Dave’s Argentinian countryside trek has been the most popular to date. Was it the countryside, the best chardy EVER or the cricket butt that made that post popular? I would like to put it down towards the off the beaten path stories more than anything.
The good news is Dave continues that sense of adventure in this edition where he ventures over the Andes, off to Chi-Chi-Chile, Peru and Machu Picchu. There are winding roads, breathtaking views and local culture to soak up— but there are some obscure stories too including seal fights, South American candy and pimp stories.
Let’s hear it from our man Dave.
The Andes bus
I had two choices; one was to head up the coast of Chile and the other was to head up through the middle of Argentina, for better or worse, as you have already read, I chose Argentina.
One of the reasons I chose Argentina was I wanted to complete a bus trip over the Andes. The ride was on the most spectacular rides I’ve ever been on, we ascended up to 4500 metres making it the highest mountain drive in the world. The variation within the desert landscapes was amazing, lots of reds, browns, greys, yellows, greys and white salt plains, it’s what I imagine to be on the moon could be like.
The views from the top of the Andes seemed to go on forever and the road kept constantly switching back making it one of the windiest roads. If you ever get the chance, I would recommend it.
After reaching the first border at Argentina, we then passed a second border in Chile at the town of San Pedro, and then headed towards the coastal town of Arica.
The Chilean border patrol was very thorough, including requesting taking out my laptop battery. There lots of police dogs about the place, I assume they were looking for any potential drug smugglers in total I was on buses for 28 hours, by far the longest of my bus trips.
Unfortunately as mentioned I wasn’t in Chile long enough to get a good impression of it, this would be the same for Peru as I was only going to be there for 3 days.
From what I can tell, the Chileans are really friendly, everyone that I spoke to, local barman, the hostel owner, the “man bracelet” salesman were all enthusiastic about having a conversation with varying degrees of success. My Spanish hasn’t improved (not that I was making a serious attempt to learn) so I had to use a lot of hand movements to explain myself, this would involve several laughs though did have unintended consequences.
An example of this was the last night I was in Arica, after indicating to the barman that I wanted to go to a nightclub, he mistook that for a strip club, needless to say not quite what I was looking for.
Feeling my way around town
The town seemed to be very Americanised, there were lots of fast food franchises, plenty of banks, mobile phone shops and so on. South America generally doesn’t have these facilities in abundance, however one of Chile’s smaller towns had plenty of these facilities in abundance. The town also has a wider selection of food choices available (supermarket as well as restaurant choices) than anywhere else I’ve been in South America. This included Chinese and Seafood which I had not seen for a while it makes me wonder what Santiago would have been like.

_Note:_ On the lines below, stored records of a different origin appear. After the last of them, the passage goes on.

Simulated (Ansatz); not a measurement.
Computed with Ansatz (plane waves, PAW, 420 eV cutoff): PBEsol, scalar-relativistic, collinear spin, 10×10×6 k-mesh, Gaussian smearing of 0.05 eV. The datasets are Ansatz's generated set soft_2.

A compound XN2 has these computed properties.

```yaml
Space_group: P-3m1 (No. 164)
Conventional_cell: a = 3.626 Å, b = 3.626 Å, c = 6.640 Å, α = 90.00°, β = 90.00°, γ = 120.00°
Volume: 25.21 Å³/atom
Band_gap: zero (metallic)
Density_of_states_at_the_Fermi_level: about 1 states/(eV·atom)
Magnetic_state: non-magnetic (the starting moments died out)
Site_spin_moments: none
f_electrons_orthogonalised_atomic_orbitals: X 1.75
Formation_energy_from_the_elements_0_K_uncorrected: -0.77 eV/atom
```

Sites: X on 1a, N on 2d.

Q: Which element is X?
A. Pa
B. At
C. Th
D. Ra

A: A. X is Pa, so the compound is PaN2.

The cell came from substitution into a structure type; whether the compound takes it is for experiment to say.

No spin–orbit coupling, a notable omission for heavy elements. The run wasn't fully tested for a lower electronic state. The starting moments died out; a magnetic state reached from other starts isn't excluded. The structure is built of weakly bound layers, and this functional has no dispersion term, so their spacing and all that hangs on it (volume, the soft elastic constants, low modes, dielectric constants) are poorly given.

Unfortunately I missed the summer here, while it appears to be set up for summer partying, and the weather was still hot, there really wasn’t much in the way of tourists about, and Arica is definitely a tourist town.
After chilling out in Salta, there was more chilling out in Arica, this involved climbing the local hill to overlook the city itself, there are a few beaches and the town sits in the middle of a coastal desert. It was the first time I had ever been to a town that was essentially a desert, even though it was on the coast.
The views are spectacular and it’s the first time I’ve seen a city like it, I also spent a lot of time sitting on the beach, the first day I actually had the beach to myself. The only time I headed out was my last night here, where a pommy backpacker and I headed out in town.
Much like everywhere else in South America, locals don’t go out till late so it was very calm, though I suspect here many people don’t go out. I had a quality cheap meal, drank some very cheap beer (Chilean beer is also much better than anything else I’ve had in South America and also had a large selection unlike Argentina and Brazil which was quite limited) and drank some very cheap Jack Daniels.
After being directed to the dodgy strip bar which seemed to be the only thing happening in town, I promptly gave up on the night and headed back to the hostel.
Outdoor markets, Seals and an American Chevy
The following day, I had some time to kill before heading over the border to Peru, so I checked out the local markets, which were quite substantial in size.
I walked up one of the main streets, it went for about a kilometre and was full of stalls, and it was a bit like the Grand Bazarre in Turkey, just outdoors and a bit smaller. I bought myself another man bracelet as well as a cheap Chilean football shirt (8 bucks bargain).
I then checked out the docks, it was full of various trawlers as well as some rather large rabid looking seals fighting with some ugly looking pelicans for food, it was a pretty funny sight.
I then headed off to the bus station to pass over the border, this involved heading to a car park full of old rusty American cars, jumping in an 1980’s Chevy , hurtling through the desert at around 100 miles an hour for 50 clicks or so and then stopping at the Chilean and Peruvian customs. I was then picked up by a much more modern Spanish car after clearing customs and now found myself in Peru…
Before I get to Cusco, my car dropped me in the local town nearest the border, I was instructed not to leave the bus station where I had to wait for 10 hours before getting my bus apparently the border town Tacna is known for its thievery. I waited and then experienced another lengthy bus ride, instead of the advertised 15 hours, it took another 25 or so hours instead, I was not very impressed and the luxury first class buses in Argentina were long forgotten. I should of taken a flight instead.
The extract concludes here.